Isle of Fire Released

Wayne Thomas Batson’s new book Isle of Fire has been released! Here’s the official announcement.

3 Responses to “Isle of Fire Released”

  1. The evil Bartholomew Thorne has returned! Through forming a deadly alliance with both the Merchant and the Raukar, he takes possession of a terrible weapon that is seemingly unstoppable. Will London survive? Will Declan Ross and Commodore Blake be destroyed? Will Cat turn to his father’s evil ways? Find out in Isle of Fire!

    Isle of Fire (sequel to Isle of Swords) is an amazing book written by the mastermind author Wayne Thomas Batson. It’s about pirates, a topic that I have found to be handled strangely in other books, but the author weaves a believable but still spellbinding tale. I love the spirituality in this book, as well. It isn’t too in-your-face but can be greatly appreciated by believers, and unbelievers might get curious about God. It doesn’t justify the horrible acts of pirates, which I have found to be a problem elsewhere, and doesn’t have objectionable content besides some violence which is not explicit. This book is great for about middle school students to adults.

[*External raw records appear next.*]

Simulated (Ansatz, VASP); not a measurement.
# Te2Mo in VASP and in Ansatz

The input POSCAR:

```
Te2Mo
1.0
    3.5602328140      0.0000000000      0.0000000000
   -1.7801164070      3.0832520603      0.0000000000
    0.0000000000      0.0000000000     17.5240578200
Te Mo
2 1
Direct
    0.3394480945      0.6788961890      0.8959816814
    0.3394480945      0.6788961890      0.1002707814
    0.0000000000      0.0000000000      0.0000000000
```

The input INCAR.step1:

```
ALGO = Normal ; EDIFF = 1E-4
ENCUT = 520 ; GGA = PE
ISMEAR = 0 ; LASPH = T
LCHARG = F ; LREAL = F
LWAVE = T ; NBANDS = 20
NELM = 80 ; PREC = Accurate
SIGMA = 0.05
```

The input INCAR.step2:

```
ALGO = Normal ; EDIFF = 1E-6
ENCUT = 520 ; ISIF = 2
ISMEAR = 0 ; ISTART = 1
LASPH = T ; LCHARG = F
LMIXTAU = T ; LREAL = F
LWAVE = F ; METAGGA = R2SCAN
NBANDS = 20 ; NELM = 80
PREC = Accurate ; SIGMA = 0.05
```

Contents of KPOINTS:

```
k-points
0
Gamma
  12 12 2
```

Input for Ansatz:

  2. “Isle of Fire” picks up shortly after the conclusion of its predecessor, “Isle of Swords”. Cat is staying with the Brethren Monks, training with them while trying to regain his memories of his past life. But he isn’t all that certain that his past is something he wants to remember.

    Meanwhile, Captain Declan Ross and his daughter Anne sail the sea recruiting pirates for his “Wolf Pack,” a group of former pirates paid by the British Government and the Brethren to hunt down other pirates. Villains, new and old, make their appearance quickly as well. Some are brutal and heartless, consumed by their desire for revenge; others are more subtle, content to wait until the proper moment to strike.

    Wayne Thomas Batson paints a broad, sweeping tale that spans the Atlantic Ocean in this tale of treachery, truth, and tempests. Things are not always what they seem–even chapter titles can be deceiving. One rarely sees the newest–and cruelest–villain, The Merchant, but his influence is felt nonetheless.

    As in Batson’s other books, some of the secondary characters are so much “larger than life” as to feel almost caricatures of reality and yet they seem perfectly real at the same time. However, the main characters internal dilemmas are as clear and real as their external ones.

    Overall, I preferred “Isle of Fire” to “Isle of Swords”. There were fewer extreme characters–or perhaps I just knew the characters better and so they felt more real–and the story is less obvious.

    One knows the good guys have to win, but how is very much uncertain. Also, I liked the fact that Declan, Anne, Cat, and the others, aren’t searching for treasure but rather truth. And they all find Truth and therefore, true treasure.

    I highly recommend this book for anyone who enjoys adventures on the high seas. But make sure you read “Isle of Swords” first!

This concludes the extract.